Formula One's engine manufacturers have been given until the French Grand Prix to finalise an agreement for future engine rules, after failing to get their unanimous support for revised regulations ahead of today's Formula One Commission Meeting.
Although all teams gave their verbal approval to what became known as the 'Indianapolis Agreement' last weekend, a bid to get everyone's signature on the paperwork ahead of today's meeting in Paris failed.
It is understood that some of the sport's independent teams are keen to get guarantees from manufacturers that agreeing to the new rules will help reduce the cost of customer power units before they sign up.
The failure to get unanimous support ahead of the F1 Commission Meeting could have left the FIA free to press ahead fully with their plans for full engine homologation in 2008.
However, with the FIA aware that a deal on future engines is close, positive discussions within the meeting resulted in the manufacturers being told that if they can get their unanimity by Magny-Cours then the FIA will be willing to listen to the proposal.
The French Grand Prix deadline is a welcome relief to the manufacturers, especially because the original deadline to make changes to the 2008 regulations was June 30.
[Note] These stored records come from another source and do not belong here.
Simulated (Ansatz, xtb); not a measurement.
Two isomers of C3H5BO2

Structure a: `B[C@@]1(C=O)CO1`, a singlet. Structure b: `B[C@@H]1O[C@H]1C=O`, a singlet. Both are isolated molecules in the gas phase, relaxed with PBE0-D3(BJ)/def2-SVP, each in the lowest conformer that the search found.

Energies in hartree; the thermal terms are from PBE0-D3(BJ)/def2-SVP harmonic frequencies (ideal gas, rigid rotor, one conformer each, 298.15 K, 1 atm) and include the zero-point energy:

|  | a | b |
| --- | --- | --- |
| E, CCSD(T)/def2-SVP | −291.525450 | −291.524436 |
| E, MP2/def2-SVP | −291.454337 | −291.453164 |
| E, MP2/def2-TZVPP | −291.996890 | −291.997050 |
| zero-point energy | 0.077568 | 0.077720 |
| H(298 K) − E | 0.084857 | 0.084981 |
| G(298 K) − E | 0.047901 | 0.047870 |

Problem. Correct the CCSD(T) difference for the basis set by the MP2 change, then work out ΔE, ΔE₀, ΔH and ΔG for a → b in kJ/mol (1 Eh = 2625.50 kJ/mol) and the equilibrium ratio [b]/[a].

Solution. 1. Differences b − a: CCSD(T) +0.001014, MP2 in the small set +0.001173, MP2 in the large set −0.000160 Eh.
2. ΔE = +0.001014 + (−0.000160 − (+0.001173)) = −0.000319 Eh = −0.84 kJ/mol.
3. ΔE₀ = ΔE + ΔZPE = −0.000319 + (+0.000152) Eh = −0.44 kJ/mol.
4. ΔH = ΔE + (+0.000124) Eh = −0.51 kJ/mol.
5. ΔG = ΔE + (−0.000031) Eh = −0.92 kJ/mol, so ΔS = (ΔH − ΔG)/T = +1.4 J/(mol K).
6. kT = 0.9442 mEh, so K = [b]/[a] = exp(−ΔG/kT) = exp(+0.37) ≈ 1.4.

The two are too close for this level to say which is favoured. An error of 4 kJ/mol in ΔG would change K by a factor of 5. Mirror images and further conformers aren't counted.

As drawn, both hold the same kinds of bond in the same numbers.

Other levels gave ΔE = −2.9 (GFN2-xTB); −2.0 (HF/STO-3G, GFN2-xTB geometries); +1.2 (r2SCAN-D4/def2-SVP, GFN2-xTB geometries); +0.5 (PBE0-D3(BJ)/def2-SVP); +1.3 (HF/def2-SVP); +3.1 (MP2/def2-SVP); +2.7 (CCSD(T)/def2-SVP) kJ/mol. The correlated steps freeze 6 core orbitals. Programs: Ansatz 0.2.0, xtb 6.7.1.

The manufacturers are hoping to avoid the threat of a full engine freeze in Formula One from 2008. The Indianapolis Agreement proposes a four-year part homologation plan from the start of 2007.
Honda's Otmar Szafnauer, who has played a key role in framing the revised engine rules, said at Indianapolis last weekend that he was hopeful the FIA would accept the proposal if it was not signed until the French Grand Prix.
"All we would have to do is change the title from Indianapolis to Magny-Cours," he explained. "I would still be okay if everyone signed it."